The Broad Center at the Yale School of Management has named Los Fresnos CISD Superintendent Gonzalo Salazar to the inaugural cohort of a prestigious 10-month leadership development program at Yale.
Salazar, the Los Fresnos superintendent since 2006, was selected as one of 20 educators from across the country to participate in the Fellowship for Public Education Leadership. The fellows met for the first time in a virtual session earlier this month.
The tuition-free program will gather superintendents, chief executive officers, and cabinet-level leaders from urban public school districts, charter school networks, and state-level education agencies for four week-long sessions starting in June 2021 on the Yale campus in Connecticut.

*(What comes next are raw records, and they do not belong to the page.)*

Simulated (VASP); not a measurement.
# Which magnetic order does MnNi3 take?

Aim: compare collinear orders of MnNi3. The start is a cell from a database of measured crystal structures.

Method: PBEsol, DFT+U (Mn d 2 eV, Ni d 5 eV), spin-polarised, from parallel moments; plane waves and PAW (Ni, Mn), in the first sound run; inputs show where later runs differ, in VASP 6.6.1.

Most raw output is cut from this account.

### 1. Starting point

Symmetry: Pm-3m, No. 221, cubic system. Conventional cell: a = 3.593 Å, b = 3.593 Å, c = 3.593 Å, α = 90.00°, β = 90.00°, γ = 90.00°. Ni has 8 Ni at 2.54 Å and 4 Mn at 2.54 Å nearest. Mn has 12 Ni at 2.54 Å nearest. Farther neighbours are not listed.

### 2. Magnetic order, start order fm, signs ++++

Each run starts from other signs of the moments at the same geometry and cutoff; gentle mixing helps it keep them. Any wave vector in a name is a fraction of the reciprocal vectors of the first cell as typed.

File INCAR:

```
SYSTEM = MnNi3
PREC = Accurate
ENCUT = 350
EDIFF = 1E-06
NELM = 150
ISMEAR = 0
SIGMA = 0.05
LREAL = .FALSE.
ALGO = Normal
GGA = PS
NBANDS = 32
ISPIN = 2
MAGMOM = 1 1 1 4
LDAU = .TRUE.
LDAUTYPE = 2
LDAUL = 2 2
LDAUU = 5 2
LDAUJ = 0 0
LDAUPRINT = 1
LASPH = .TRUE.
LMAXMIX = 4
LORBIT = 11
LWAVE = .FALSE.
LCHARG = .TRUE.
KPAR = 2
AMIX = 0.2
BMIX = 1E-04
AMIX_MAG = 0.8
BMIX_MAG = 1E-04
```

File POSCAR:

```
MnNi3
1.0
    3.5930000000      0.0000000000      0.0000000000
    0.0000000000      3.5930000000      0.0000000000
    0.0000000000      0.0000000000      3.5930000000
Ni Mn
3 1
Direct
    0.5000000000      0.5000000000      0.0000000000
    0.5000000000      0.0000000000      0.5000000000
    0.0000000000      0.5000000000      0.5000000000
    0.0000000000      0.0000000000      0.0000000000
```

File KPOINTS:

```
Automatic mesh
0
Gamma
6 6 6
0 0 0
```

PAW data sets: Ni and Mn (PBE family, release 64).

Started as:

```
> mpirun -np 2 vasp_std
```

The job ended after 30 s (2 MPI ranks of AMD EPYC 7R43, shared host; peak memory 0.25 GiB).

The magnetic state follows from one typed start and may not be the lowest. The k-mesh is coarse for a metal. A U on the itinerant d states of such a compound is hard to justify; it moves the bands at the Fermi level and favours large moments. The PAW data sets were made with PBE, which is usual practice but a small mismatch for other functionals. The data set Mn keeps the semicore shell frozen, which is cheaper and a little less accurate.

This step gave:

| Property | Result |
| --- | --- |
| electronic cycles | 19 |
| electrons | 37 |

Salazar said the Broad organization reached out to him about a year ago about the fellowship, later flew him to California for an interview process that took place in Beverly Hills. The Broad Center at Yale School of Management is the successor organization to the previously independent Broad Center in Los Angles and part of the Eli and Edyth Broad Foundation.
The 20 inaugural fellows are from 11 states and the District of Columbia; 12 are leaders in traditional public school districts, two at state education agencies, and six at public charter school networks, with tenures ranging from a year to more than a decade in their current roles. Sixteen of the fellows identify as people of color.
Salazar is one of three fellows from Texas. The others are Joe Siedlecki, deputy commissioner of the Texas Education Agency, and Jaideep Hebbar, chief strategy and financial officer of KIPP Texas Public Schools, a charter school network.
Salazar said he looks forward to interacting with colleagues from across the country. He said he hopes to “convert my experiences into opportunities and initiatives that produce opportunities for students to experience success.”
A goal of the fellowship is to “build capacity and acquire skills to reach a higher level of proficiency in school leadership,” Salazar said, adding that he looks at the fellowship as an opportunity “to make our region proud, to share strategies that work for us and to share the great things happening in public school education in the Rio Grande Valley.”
The Broad Foundation is the Los Angeles philanthropy that in 2008 awarded the Broad Prize for Urban Education to the Brownsville Independent School District and a few years later awarded the Broad Prize for Public Charter Schools to the Valley-based IDEA Public Schools. Both awards recognized closing achievement gaps.